Mark's Mailbag are occasional posts to the blog in response to questions people submit on the Fishing 411 website.  Mark personally responds to the question and when relevant, we repost his answer here.  If you have a question you would like to ask Mark, please visit us at

On December 25, 2014, John writes:  "Hi Mark. Merry Christmas to you and your family. The last few years I've enjoyed making my own harnesses . Have you ever tried circle hooks so you don't hook the smaller ones so deep? If so what size ?"

Circle Hook
Mark replies:  Circle hooks are a great invention, but they are designed for targeting powerful fish like saltwater species and larger freshwater species including musky, catfish, stripers, etc. When these powerful fish bite the circle hook is set without having to physically jerk the rod. Circle hooks are most often used in combination with live or cut bait.

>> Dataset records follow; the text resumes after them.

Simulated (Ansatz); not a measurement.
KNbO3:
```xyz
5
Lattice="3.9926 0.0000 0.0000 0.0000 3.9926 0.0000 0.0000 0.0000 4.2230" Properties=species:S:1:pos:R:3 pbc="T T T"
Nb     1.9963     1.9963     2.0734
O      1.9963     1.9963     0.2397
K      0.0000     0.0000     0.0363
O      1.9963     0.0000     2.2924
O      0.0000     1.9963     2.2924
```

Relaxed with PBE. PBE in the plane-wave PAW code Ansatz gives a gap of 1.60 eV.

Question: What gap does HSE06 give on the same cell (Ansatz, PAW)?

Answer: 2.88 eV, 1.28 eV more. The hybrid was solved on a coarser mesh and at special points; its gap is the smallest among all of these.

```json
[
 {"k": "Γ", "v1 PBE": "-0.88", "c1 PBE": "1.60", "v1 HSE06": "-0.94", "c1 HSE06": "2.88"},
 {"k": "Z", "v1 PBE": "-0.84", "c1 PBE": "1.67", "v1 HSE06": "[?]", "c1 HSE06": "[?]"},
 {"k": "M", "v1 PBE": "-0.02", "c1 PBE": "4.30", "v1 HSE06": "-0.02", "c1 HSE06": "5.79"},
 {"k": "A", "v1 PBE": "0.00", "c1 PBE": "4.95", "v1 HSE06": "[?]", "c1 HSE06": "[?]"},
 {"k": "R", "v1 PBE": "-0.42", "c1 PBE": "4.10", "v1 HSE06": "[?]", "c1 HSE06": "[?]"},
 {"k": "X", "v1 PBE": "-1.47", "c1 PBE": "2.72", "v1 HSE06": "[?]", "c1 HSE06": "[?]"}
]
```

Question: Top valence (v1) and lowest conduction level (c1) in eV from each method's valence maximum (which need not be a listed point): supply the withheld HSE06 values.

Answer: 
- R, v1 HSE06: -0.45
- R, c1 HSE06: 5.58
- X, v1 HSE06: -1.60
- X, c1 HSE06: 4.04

It seems obvious that using a circle hook would work well for certain live bait fishing applications like fishing crawler harnesses for walleye. Actually, I find that circle hooks do not function well for walleye live bait fishing applications.

Walleye routinely bite so light that they don’t get “hooked” on the initial strike. Walleye also have the unnerving habit of sucking in a bait, only to blow it back out almost instantly. When using traditional “beak” style live bait hooks that have an
exposed hook point, there is a better chance the hook will prick the tissue on the inside of the fish’s mouth. If the hook pricks the tissue when the fish turns and runs away it will essentially be setting the hook deeper into it’s mouth.

The author’s “Big Brother” Mike Romanack caught this nice walleye using
traditional beak style live bait hook. Beak hooks feature a hook point that
is straight and exceptionally sharp enabling the hook to prick and hold
hard tissue inside the mouth of the walleye with very little resistance.
Using a  circle hook would enable the walleye to more easily blow out the bait without getting hooked. If the fish turns to run with the bait in it’s mouth and then feels resistance, it can still blow out the bait without getting hooked when circle hooks are used.

Note the large No. 2 beak hooks used by Jake Romanack to catch this
Saginaw Bay walleye. Big hooks help in hooking and holding more walleye.
Red hooks like these are also a favorite of both Jake and Mark.
My advice is to stay with a good quality beak style hook for walleye crawler harness rigging. I favor using two No. 2 size hooks when targeting open water fish on places such as Saginaw Bay, Lake Erie, Green Bay, etc., where the average fish is likely to be 20 inches long or greater. On in-lake lakes where the fish run small or where weeds are an issue, I will often rig my harnesses using a pair of No. 4 beak hooks. Using super sharp premium hooks or sharpening the hooks using a flat file is the best defense against a fish biting and then spitting out the rig.